I would like to known what is the equation of the iso-density surface of a Gaussian mixture distribution.
Is such an iso-density surface a union of ellispoids?
Let's say that this Gaussian mixture is in dimension $d$ and is composed of $G$ clusters whose respective proportions, means and covariance matrices are $\tau_k$, $m_k$ and $\Sigma_k$.
I know that if $G=1$, this distrubtion is Guassian and its iso-density equation is the following: $$ (\mathbf{x}-\mu)^T\Sigma^{-1}(\mathbf{x}-\mu)=-\operatorname{ln}\left(\alpha^2\right). $$ where $\alpha$ is the density.
I cannot manage to find a tractable equivalent result for Gaussian mixture distribution.
For a given multivariate Gaussian distribution, the iso-density locus is an ellipsoid.

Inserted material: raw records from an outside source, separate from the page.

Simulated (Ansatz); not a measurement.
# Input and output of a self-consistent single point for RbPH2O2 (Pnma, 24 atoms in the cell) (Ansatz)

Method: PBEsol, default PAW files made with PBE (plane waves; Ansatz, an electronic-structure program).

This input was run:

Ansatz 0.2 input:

Let $\mathbf{x}\in\Bbb{R}^n$ be an $n$-dimensional random vector that is distributed normally around ${\mu}\in\Bbb{R}^n$ with covariance matrix $\Sigma\in\Bbb{S}_{++}^n$, where $\Bbb{S}_{++}^n$ denotes the set of all symmetric positive definite matrices with entries in $\Bbb{R}$. That is, $\mathbf{x}\sim\mathcal{N}(\mu,\Sigma)$. The probability density function (pdf) of $\mathbf{x}$ is given by $f\colon\Bbb{R}^n\to\Bbb{R}_+$, $$ f(\mathbf{x})=\frac{1}{(2\pi)^{\frac{n}{2}}\vert\Sigma\vert^{\frac{1}{2}}} \exp \Bigg( -\frac{1}{2}(\mathbf{x}-\mu)^\top\Sigma^{-1}(\mathbf{x}-\mu) \Bigg). $$ The locus of all points for which the pdf has a particular value, say $c\in\Bbb{R}_+$, is given by the equation $$ f(\mathbf{x})=c. $$ Now, let the above value ($c$) be equal to a fraction of the maximum density (which appears when $\mathbf{x}=\mu$), i.e., $$ c = a f_{\max} = a f(\mu) = \frac{a}{(2\pi)^{\frac{n}{2}}\vert\Sigma\vert^{\frac{1}{2}}}, $$ where $a$ could be equal to $0.003$, for instance. Then $$ f(\mathbf{x})=c \implies \frac{1}{(2\pi)^{\frac{n}{2}}\vert\Sigma\vert^{\frac{1}{2}}} \exp \Bigg( -\frac{1}{2}(\mathbf{x}-\mu)^\top\Sigma^{-1}(\mathbf{x}-\mu) \Bigg) = \frac{a}{(2\pi)^{\frac{n}{2}}\vert\Sigma\vert^{\frac{1}{2}}}, $$ or $$ \exp \Bigg( -\frac{1}{2}(\mathbf{x}-\mu)^\top\Sigma^{-1}(\mathbf{x}-\mu) \Bigg) =a \implies (\mathbf{x}-\mu)^\top\Sigma^{-1}(\mathbf{x}-\mu) = -2\ln(a), $$ or $$ (\mathbf{x}-\mu)^\top\Sigma^{-1}(\mathbf{x}-\mu) = \ln\Big(\frac{1}{a^2}\Big), $$ which is the equation of an ellipsoid. Furthermore, by performing eigen-decomposition to $\Sigma$, i.e., we have $$ \Sigma = U\Lambda U^\top, $$ where $U$ is an orthonormal $n\times n$ matrix (holding the eigenvectors of $\Sigma$), and $\Lambda = \operatorname{diag}(\lambda_1,\ldots,\lambda_n)$ is an diagonal $n\times n$ matrix consisting of the eigenvalues of $\Sigma$. Then, using the fact that $U$ is orthonormal (i.e., $U^{-1}=U^\top$), we have $$ \Sigma^{-1} = (U^\top)^{-1}\Lambda^{-1}U^{-1} = \Big(U^\top(\mathbf{x}-\mu)\Big)^\top \Lambda^{-1} \Big(U^\top(\mathbf{x}-\mu)\Big). $$ By letting $\mathbf{y}=U^\top(\mathbf{x}-\mu)$, the ellipsoid can be rewritten as $$ \mathbf{y}^\top \Lambda^{-1} \mathbf{y} = \ln\Big(\frac{1}{a^2}\Big) \implies \sum_{i=1}^{n}\Bigg(\frac{y_i}{\sqrt{\lambda_i}}\Bigg)^2 = \ln\Big(\frac{1}{a^2}\Big). $$
You could use the above process for a mixture of Gaussians, as well.